In the announcement, John Morton, Co-founder & CTO at Quantum Motion, said:
As founders we were inspired by the breathtaking accomplishments of silicon technology, with city-like complexity delivered on centimetre scale chips. Now, Quantum Motion’s chips can be used not only for bits but also for qubits, unlocking a future in which quantum computers are both fast and ubiquitous.
The founders frame the company’s strategy as industrialisation: moving from demonstrations to reproducible, manufacturable hardware that can be integrated into existing compute ecosystems.
Quantum Motion’s emphasis on silicon and CMOS compatibility places it in a subset of the quantum hardware market pursuing industrial-scale manufacturing pathways. That contrasts with approaches that currently rely on specialised cryogenic or bespoke infrastructure and which could face higher barriers to widespread deployment due to power, space and site requirements.
The deal also reflects how public and private capital are aligning around projects that promise interoperability with established semiconductor supply chains. The GlobalFoundries partnership and the UK National Quantum Computing Centre deployment are tangible signs of that alignment.

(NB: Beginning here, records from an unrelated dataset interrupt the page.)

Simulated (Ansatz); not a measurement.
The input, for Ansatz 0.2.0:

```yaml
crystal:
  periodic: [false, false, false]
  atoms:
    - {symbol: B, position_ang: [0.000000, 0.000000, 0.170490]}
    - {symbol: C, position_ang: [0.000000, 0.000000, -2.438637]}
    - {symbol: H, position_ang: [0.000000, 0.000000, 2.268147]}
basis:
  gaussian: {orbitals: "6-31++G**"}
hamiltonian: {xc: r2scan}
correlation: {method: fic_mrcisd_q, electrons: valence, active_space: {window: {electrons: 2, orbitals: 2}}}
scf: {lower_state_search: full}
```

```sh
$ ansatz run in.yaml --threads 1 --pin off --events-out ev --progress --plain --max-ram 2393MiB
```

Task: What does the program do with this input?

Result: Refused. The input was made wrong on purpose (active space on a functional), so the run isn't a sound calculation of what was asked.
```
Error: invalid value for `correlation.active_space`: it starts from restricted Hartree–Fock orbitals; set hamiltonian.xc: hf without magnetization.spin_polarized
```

Broader adoption of energy-efficient quantum hardware would influence how data centres evolve and could reshape procurement choices for organisations planning AI and high-performance compute capacity across Europe. The involvement of the British Business Bank underscores UK policy interest in keeping core quantum capabilities onshore while private capital pushes commercialisation.
Quantum hardware remains an early market with technical and commercial risks, but this round highlights growing investor conviction in routes that prioritise manufacturability and data centre compatibility as the next stage of scaling quantum technology across the UK and Europe.